Just as I joked about using sex as a reward for men figuring out our "cryptic" statements like, "We're out of toilet paper", I make light of a lot of the generalities about men and women. So I'm going to own up to my guilt here. You can choose to bash it if you like, exchange of ideas is what makes the world go round, right?
1. I do say fine. Often it means, "It's not about you and I'm working through it." Many times it means, "I don't come to you with my problems because I want to fix them myself and do not want your 7 suggestions on how YOU would fix it." This is a habit. It's a bad one. Yes, occasionally it means, "You pissed me off. I am not ready to talk to you about it." It's still a lie (as Diego pointed out). It's not right.
2. I do things by myself in relationships out of anger. If I asked my partner to help me out (yes, I asked for help sometimes) and he said he would do it, but days went by without any action... I would do it myself and be pissy. I don't ask for help often. If I wanted the lawn mowed 3 days from now I would have said 3 days from now. Again, this is a bad habit. It's also based on a couple of relationships, and I have to fight not to be that same woman next time.
3. I get pissed off when a partner doesn't remember simple things. I don't like onions. If we've shared years worth of meals and I have specifically mentioned many times that I don't like onions, yet he orders me a sandwich and has them throw onions on EVERY TIME... I get pissed. However, I don't mention it when I call to beg him to bring me a sandwich because I was too stupid to remember to bring my lunch. I just figure he will eventually remember. Another bad decision on my part. I still think it's ridiculous that he never seemed to remember.

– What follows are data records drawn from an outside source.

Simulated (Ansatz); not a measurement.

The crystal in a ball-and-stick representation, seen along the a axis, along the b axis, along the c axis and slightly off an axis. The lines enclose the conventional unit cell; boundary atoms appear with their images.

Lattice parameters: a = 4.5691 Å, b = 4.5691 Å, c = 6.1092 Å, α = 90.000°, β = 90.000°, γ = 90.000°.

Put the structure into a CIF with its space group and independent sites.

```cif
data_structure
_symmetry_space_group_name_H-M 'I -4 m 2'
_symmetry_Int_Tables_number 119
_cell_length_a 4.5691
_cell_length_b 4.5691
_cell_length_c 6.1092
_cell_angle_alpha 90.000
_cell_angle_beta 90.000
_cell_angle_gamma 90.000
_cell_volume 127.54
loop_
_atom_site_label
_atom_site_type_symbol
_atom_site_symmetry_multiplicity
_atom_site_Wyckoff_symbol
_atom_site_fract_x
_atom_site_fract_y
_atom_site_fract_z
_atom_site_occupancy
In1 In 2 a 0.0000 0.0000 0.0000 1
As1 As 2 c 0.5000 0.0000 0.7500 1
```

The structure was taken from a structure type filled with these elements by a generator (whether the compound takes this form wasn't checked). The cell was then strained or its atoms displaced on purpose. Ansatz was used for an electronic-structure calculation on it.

4. I don't state that I want more from a relationship until I am so frustrated it's too late. This is probably the worst of the whole bunch in my opinion. I reach out. I express my love. If it doesn't come back to me it hurts. When I'm finally asked, "What do you want from me?" I feel like screaming. By this time I've probably been an uber-bitch. I get it. I'm working on saying what I want.
I haven't given up on the entire male gender. Sure, those people who perpetuate the stereotype are always going to be out there. I try to remember that if I don't embody all of the negative stereotypes that are pinned on women that surely there are men out there that can say the same.